Wednesday, 27 November 2013

I order you to buy my friend Christine Donougher's "The Wretched", the new Penguin translation of "Les Misérables"

I was reading Witness (1952), the 800-page autobiography of the former Soviet spy Whittaker Chambers last week, when I came upon a five-page section about the enormous influence of Victor Hugo's Les Misérables on this extraordinary man's life. This was a coincidence (or, as I prefer to believe, an example of Jungian synchronicity) because my wife and I were due to attend a launch party at the weekend for the new Penguin translation of Les Misérables by our friend, Christine Donougher, who I've known since university, and who is married to an old school chum, the journalist and art historian Rod Conway Morris (a link to whose website can be found in the right-hand column of this blog).

Christine translates contemporary and classic books - mainly novels and short story collections - from French and Italian into English. I'm trying to figure out how many she's written to date - judging from this Amazon page, it's about 20 (she's coming over for dinner soon, so I'll ask). The Wretched is undoubtedly her longest work to date - let's face it, it's one of the biggest classic translations anyone can undertake: the hardcover edition, including her notes at the back, runs to an eye-watering 1,475 pages, which means it outstrips the Penguin edition of War and Peace by a comfortable 70 pages. No wonder this marathon venture took her over three years. I think we can safely conclude that her reserves of intellectual stamina and powers of concentration are cosmic. Fortunately, she's also an extremely gifted writer - I know, because I've read some of her previous translations (Tales from the Saragossa Manuscript - available here - is a particular favourite).

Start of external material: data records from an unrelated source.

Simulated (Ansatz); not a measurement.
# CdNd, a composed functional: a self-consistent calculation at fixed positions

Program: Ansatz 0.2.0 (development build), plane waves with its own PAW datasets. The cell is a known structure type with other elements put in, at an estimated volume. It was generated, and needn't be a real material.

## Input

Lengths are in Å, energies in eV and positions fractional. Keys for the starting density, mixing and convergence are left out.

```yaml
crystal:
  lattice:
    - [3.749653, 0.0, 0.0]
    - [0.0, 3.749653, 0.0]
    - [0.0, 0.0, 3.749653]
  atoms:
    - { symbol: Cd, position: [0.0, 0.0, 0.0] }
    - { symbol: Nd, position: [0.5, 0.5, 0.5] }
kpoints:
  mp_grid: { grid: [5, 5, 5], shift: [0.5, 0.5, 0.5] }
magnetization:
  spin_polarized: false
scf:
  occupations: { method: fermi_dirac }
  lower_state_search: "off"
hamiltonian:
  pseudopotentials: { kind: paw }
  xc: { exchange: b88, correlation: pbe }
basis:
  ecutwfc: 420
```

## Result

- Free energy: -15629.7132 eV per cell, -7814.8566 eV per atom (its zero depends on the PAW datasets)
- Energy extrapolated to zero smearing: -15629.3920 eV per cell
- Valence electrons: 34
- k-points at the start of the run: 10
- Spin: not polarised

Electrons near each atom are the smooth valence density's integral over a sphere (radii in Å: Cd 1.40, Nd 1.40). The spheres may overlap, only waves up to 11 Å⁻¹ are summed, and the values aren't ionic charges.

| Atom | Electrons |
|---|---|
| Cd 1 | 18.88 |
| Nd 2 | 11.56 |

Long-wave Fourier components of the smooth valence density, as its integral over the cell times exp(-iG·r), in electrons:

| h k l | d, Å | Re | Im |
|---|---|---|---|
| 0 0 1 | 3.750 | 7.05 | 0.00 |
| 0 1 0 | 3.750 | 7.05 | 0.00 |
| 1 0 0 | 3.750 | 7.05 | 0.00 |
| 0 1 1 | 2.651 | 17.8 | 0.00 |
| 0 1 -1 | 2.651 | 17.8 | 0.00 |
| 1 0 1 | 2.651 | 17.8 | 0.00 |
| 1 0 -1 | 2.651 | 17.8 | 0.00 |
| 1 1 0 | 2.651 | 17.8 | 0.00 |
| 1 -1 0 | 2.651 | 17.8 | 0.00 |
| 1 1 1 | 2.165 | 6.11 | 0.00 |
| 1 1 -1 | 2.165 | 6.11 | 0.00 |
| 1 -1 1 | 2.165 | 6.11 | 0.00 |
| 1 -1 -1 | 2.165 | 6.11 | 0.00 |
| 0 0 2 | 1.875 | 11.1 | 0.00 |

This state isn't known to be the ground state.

I've never read Les Misérables. I only know it from the excellent 1935 film version starring Frederic March and Charles Laughton, and that endlessly-played clip of Anne Hathaway singing "I Dreamed a Dream" live in the film of the musical released last year, which is very moving (here). But I reckon it's time to take the plunge: I've ordered Christine's translation (available from Amazon, here) and that's my Christmas reading sorted. Even if a friend hadn't produced a translation of this massive work, I think Whitaker Chambers' description of the extraordinary impression the novel made on him would have convinced me to finally read it:
"In its pages can be found the play of forces that carried me into the Communist Party, and in the same pages can be found the play of forces that carried me out of the Communist Party. The roots of both influences are in the same book, which I read for almost a decade before I ever opened a Bible, and which was, in many respects, the Bible of my boyhood." 
(Coincidentally, Chambers also translated some two dozen books, some French, but mainly German - including Bambi! - but he never did anything on the scale of The Glums.)

In case you were wondering, the party - which, fittingly for such a literary event, took place in Hampstead - was excellent.


  1. The new translation is really really good. I posted a review here:

    1. Thank you very much, Anonymous - splendidly informative and knowledgable review: I've emailed Christine Donougher to make sure she sees it!